BP CEO receives 20% pay rise despite record loss and 7,000 axed jobs

March 04, 2016 | Company Operations, Management

London, UK | – British multinational oil major BP said on Friday its chief executive Bob Dudley’s total remuneration rose by 20 per cent in 2015, despite the firm delivering one of the lowest profits in its history.

Chief Executive Bob Dudley’s total pay rose 20 percent to nearly 14.1 million pounds ($20 million) in 2015, a year when the oil major settled most of its U.S. oil spill litigations but also posted a large loss as crude prices plummeted.

BP has slashed thousands of jobs and sharply cut investments over the past year in the face of the market downturn, while reaching a landmark $20 billion settlement to resolve most claims from its deadly 2010 Gulf of Mexico oil spill.

Dudley’s pay has become a regular point of tension during the firm’s annual shareholder meetings, with some investors questioning the size of the package during tough times.

The next meeting is scheduled for April.

Last month BP reported a $6.5 billion loss for 2015 and its fourth-quarter underlying replacement cost profit, its definition of net income, came in at $196 million, well below analyst expectations of $730 million.

BP has repeatedly argued it needs to remain competitive and its remuneration is lower than of most U.S. companies.

In its annual report on Friday, BP said executive directors received no increase in base salary in 2015 and that senior leadership would not see salary increases this year either.

As such, Dudley’s 2015 pay was little changed at $13.1 million. Including pension, however, his total remuneration rose to $19.6 million from $16.4 million a year earlier.

Dudley’s remuneration has for a number of years been restated to include the value of BP’s contribution to his U.S. retirement savings, BP said.

Ann Dowling, chair of BP’s remuneration committee, said the company delivered strong operating and safety performances throughout 2015.

“The oil price is outside BP’s control, but executives performed strongly in managing the things they could control and for which they are accountable. BP surpassed expectations on most measures and directors’ remuneration reflects this,” Dowling said in the report.
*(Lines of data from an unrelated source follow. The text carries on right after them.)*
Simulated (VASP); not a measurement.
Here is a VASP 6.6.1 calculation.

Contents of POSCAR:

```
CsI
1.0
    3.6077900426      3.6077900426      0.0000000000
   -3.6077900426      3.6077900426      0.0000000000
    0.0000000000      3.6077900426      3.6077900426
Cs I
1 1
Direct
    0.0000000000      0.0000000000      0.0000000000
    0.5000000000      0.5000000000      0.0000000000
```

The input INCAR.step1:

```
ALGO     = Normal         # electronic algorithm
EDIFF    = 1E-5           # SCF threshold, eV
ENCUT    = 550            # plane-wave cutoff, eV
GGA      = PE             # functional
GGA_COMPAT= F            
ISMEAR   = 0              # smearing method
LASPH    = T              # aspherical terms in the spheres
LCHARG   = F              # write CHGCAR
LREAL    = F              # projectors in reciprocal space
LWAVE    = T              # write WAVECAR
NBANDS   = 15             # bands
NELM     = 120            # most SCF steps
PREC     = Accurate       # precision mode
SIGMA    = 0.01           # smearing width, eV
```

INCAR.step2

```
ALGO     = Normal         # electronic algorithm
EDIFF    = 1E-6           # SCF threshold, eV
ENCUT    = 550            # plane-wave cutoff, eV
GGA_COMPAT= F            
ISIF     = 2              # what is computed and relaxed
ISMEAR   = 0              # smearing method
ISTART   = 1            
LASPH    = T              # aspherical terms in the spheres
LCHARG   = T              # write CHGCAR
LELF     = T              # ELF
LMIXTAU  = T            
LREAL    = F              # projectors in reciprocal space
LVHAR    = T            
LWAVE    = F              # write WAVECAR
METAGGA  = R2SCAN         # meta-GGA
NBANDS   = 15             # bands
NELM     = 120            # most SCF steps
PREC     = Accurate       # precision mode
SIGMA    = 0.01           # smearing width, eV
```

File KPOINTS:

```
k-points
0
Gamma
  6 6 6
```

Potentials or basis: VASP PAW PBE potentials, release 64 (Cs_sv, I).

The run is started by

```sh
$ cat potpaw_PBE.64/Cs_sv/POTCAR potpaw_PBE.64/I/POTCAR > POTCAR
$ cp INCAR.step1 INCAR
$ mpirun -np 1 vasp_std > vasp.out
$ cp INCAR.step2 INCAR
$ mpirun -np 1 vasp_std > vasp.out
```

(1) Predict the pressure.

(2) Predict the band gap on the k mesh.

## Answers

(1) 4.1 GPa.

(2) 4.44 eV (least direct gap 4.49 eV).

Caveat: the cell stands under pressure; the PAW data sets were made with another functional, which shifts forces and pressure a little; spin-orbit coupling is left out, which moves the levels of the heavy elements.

BP said that while industry costs had come down sharply following the near 70 percent decline in oil prices over the past 20 months, “this will be a tough period of intense change for the industry as it adapts to this new reality.”

Chairman Carl-Henric Svanberg said in the current low oil price environment BP aimed to rebalance sources and uses of cash to ensure it covered capital expenditure and shareholder distributions with operating cash flow.

“We anticipate that all the actions we are taking will capture more deflation and drive the point of rebalance to below $60 per barrel,” he said.

BP has said it expects oil prices to remain low in the near term.